Uber’s Hanoian general manager talks helicopter rides, the future of Vietnamese transportation and quitting Harvard to work for the “unicorn of the tech start-up world”. By Dana Filek-Gibson. Photos by Vinh Dao.
You dropped out of Harvard Business School to work for Uber. What made you decide to do this?
My first year at Harvard provided me with fresh perspectives and got me intrigued with the idea of running a start-up. Uber is the unicorn of the tech start-up world. Everything we have achieved in the past five years has been amazing, but it is only a very early start. There are many ideas traditionally thought unimaginable; Uber can bring them to life. I am excited about the opportunity to bring the very best of the first world to every Vietnamese – that prospect prompted me to join Uber.
According to the company’s website, Uber has now launched in 54 countries worldwide. What made Vietnam a good place to introduce the service?
Vietnam is a spotlight emerging market that Uber definitely wants to be in: with a young population receptive to new technology, high penetration of mobile phone and 3G services, high growth of credit card usage and alternative payment methods and a transportation industry with much room for growth and improvement. The start-up community in Vietnam is vibrant and the digital economy is still in a nascent stage. We’d love to contribute our share to make it even more awesome.
How are things going for Uber Vietnam so far? The company has had a few ups and downs here over the past several months; how do you see the service developing over the next year?
Phenomenal. Ho Chi Minh City had been, for a long period, the fastest-growing city in the world for Uber! Hanoi, launched two months ago, has already shown great momentum. Ho Chi Minh riders are consistently taking more trips per week than riders in any other city in the world. We are extremely grateful for our riders who have embraced our services, our partners who have put in the effort to build the business with us, our partner drivers who have worked tirelessly to deliver an exceptional ‘everyone’s private driver’ experience, our Uber friends who have shown unwavering support and the government for having embraced new technology benefitting local communities.
What is a typical day like for you?
There is no typical day at Uber. Our business is evolving so fast it makes yesterday feel like a distant past. We’ve got so many mind-blowing ideas to execute in Vietnam, choosing which ones to work on is a tough choice. Think flying around Saigon in a helicopter for the cost of a bowl of pho. We did it in many countries and Vietnam could be the next!

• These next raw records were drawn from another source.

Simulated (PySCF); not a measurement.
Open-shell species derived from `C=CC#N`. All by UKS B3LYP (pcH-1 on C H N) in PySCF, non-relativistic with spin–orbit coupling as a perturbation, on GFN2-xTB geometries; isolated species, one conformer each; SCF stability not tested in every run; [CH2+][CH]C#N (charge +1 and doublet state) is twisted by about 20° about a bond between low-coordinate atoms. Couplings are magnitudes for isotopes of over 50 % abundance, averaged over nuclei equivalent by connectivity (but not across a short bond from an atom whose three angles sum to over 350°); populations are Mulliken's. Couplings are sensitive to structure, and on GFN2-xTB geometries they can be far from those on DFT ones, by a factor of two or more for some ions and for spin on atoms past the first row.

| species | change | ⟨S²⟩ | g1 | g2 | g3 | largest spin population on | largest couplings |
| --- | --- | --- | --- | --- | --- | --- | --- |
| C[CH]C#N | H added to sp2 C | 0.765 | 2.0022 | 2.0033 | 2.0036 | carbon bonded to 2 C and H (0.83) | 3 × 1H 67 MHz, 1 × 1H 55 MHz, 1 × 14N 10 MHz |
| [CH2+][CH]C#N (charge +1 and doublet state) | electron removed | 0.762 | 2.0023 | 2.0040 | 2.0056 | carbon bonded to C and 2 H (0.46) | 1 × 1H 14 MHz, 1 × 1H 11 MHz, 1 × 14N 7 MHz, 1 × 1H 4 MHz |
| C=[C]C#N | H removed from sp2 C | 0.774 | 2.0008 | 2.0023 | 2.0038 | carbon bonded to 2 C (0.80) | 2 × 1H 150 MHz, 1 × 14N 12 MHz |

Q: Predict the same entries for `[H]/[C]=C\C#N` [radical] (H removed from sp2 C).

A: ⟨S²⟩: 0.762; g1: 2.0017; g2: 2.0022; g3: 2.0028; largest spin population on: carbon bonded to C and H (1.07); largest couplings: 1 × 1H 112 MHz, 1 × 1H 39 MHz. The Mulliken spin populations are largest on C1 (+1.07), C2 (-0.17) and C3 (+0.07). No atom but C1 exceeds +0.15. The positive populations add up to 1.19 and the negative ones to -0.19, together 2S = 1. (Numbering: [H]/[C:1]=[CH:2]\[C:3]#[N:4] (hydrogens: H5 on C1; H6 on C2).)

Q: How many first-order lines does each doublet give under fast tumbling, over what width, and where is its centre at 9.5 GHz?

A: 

I also love to spend time with our driver-partners to learn about their personal stories. One driver served in the army for almost 30 years driving tanks and the like. He came back to Ho Chi Minh City after his service, felt estranged in his own city, worked on many grueling jobs to support his family but it was difficult to make ends meet. Now he drives as a partner with Uber, making really good money and having fun interacting with interesting riders every day. I feel humbled by all the hard work our driver-partners put in to ensure everyone is provided a five-star experience and a safe, reliable ride home.
Over the last few years, Uber has brought to light a new challenge both in Vietnam and abroad, as its business model does not yet exist in many countries. What are some of the difficulties you’ve encountered in blazing this new trail? What are the benefits?
Uber as a concept and business is really new so misunderstandings about our business models are common. The great thing, though, is that riders and drivers love Uber, which plays a vital role in helping governments better understand the benefits of Uber to local communities. It is really important to understand that we are not a taxi or transportation company but a technology company at the forefront of the sharing economy. Our mobile app simply provides a platform to connect riders and drivers.
Some say riding in an Uber car is not safe and the ride is not insured – in fact, all Uber rides are insured. Our process and technology make Uber rides far more reliable and safer than existing alternatives. We facilitated more than 140 million trips last year globally with only a few hiccoughs.
Some say we negatively impact economic growth. It is not the case. We empower entrepreneurship that is the foundation of economic growth. In the status quo, most drivers are employees. They make a meagre salary and the company takes a larger share of the profit. Now imagine with better income from Uber, they can finance a car to become their own boss, earning more money for their families. More drivers borrow money from banks to buy cars, banks’ lending business picks up, which in turn channels deposits to loans more effectively and fluidly. More drivers buy cars, car sales go up and drive more growth in the automotive sector. And the positive effects to other industries and sectors snowballs.
Uber has said that it wants to help develop the transportation industry in Vietnam. How does the company plan to do this?
No business can survive in the long run without contributing to the community it lives and breathes in. It happens that our business model could help make the transportation industry more efficient and productive as well as enrich the cities we live in.
The first thing we could help is to optimize the number of cars on the road. More than often, this means taking cars off the road. How so? Many cars are roaming the road with no one but the driver! Uber technology facilitates supply to meet demand perfectly. A ridesharing program could increase the average number of passengers in a vehicle. Fewer cars on the roads means less congestion, less pollution and a greener environment for everyone. It makes the city more livable.
The second thing is affordability and accessibility of transportation. We are not a rich country but basic and recurring needs like getting from point A to point B are still expensive. A one-kilometre ride in a taxi would cost a Singaporean less than 15 minutes of their average hourly earnings whereas it would cost a Vietnamese 3.5 hours of work; that’s 14 times more expensive, relatively speaking. Uber wants to make transportation affordable for everyone.
Lastly, most cities have not had access to granular data describing the flows and trends of private traffic. The data provided by Uber will help policymakers and city planners develop a more detailed understanding of where people in the city need to go and how to improve traffic flows and congestion to get them there, with data-driven decisions about traffic planning, congestion reduction, flow of residents across the city and public transport planning. With data, cities are better informed to identify where the best places are to add additional metro stops. Or take a more down-to-earth example: there are thousands of potholes in Hanoi to be filled but which one you are going to fill first with limited manpower? Data can help improve city infrastructure and create safer streets.
How do you get around the city?
Uber, of course. Not because I don’t like driving. It’s simply because, instead of driving, navigating the traffic and looking for parking I can spend that time catching up on work, listening to music, letting my thoughts wander or just napping.